Finally, I was most disappointed and actually really sad about how the Stalker encounters play in DS 3. First introduced in DS2, the three sections they were in were high points for me because of their combat behavior and the areas they inhabited. These necromorphs only show up in large, cordoned off arena-style areas filled with towering maze-like geography. These sections are nerve-wracking games of cat with deadly rending talons and mouse with plasma cutter. Instead of running at you like everything else, but by peeking around corners and scampering behind you, waiting and waiting until you've looked away before executing a fast and frantic charge towards you while screaming the most horrible bloody murder. They were unpredictable like any other enemy I fought in those games, and that scared me; it stands as a uniquely “Dead Space” moment for the franchise, and I was looking forward to the same high-tension scenarios in 3.

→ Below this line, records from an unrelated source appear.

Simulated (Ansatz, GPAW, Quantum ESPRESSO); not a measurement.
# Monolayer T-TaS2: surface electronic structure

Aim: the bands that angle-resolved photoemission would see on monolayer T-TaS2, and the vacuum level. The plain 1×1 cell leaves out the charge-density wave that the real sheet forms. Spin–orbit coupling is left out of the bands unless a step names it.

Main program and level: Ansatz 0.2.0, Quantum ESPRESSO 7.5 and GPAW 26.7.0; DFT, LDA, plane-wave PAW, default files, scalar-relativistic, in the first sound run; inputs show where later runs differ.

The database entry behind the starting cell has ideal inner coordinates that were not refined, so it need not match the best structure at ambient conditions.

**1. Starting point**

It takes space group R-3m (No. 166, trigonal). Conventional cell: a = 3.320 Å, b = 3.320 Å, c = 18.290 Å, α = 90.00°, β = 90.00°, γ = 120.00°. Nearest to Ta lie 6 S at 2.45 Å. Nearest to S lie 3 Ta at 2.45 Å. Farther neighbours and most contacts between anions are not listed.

But like everything else in DS3, the Stalkers are a shadow of their former glory. You fight them about 3-4 times in DS3, but there seemed to be huge difference in their hunting approach. Each time I got to the start of an area with tons of player-high boxes, they'd cry out and then they would all run at me one after the other, with absolutely no pause for effect, or scurrying off to tempt me into getting lost in the maze trying to hunt them. Why would I do that when they literally throw themselves at me? It reduced the most terrifying enemy from Dead Space 2 into the blandest and least exciting. They lost a lot of their effectiveness in the broad daylight that the second half of the game trades in, and their peeking animation: something that made me actually think that they were hunting me, slowing driving me to run and be caught unaware by a charge, was utterly ridiculous if they were just going to charge me. It was almost like the game was giving me an insulting, half-hearted glance, like "Hey, are you still in front of me, paying attention to the game? Ok, good." Compare that to their introduction:
Now for the weapons. For the most part, I thought new crafting elements in the game never required me to buy any microtransactions at all. However, the decision to limit players to 2 weapon slots and having universal ammo was a massive design flaw that got rid of the survival-horror elements that made the first game so scary and tense. Dead Space 3 limits the player in how they approach combat, but when the entire series is built on its novel limb-dismemberment, the "you're not going to just pump enemies full of lead" style the first two had, throwing in a bunch of conventional guns feels antithetical. For goodness sake, you start this game shooting humans with a gun firing bullets like Gears of War! But the implementation of the new weapon crafting system in DS 3 is the biggest offender in my eyes.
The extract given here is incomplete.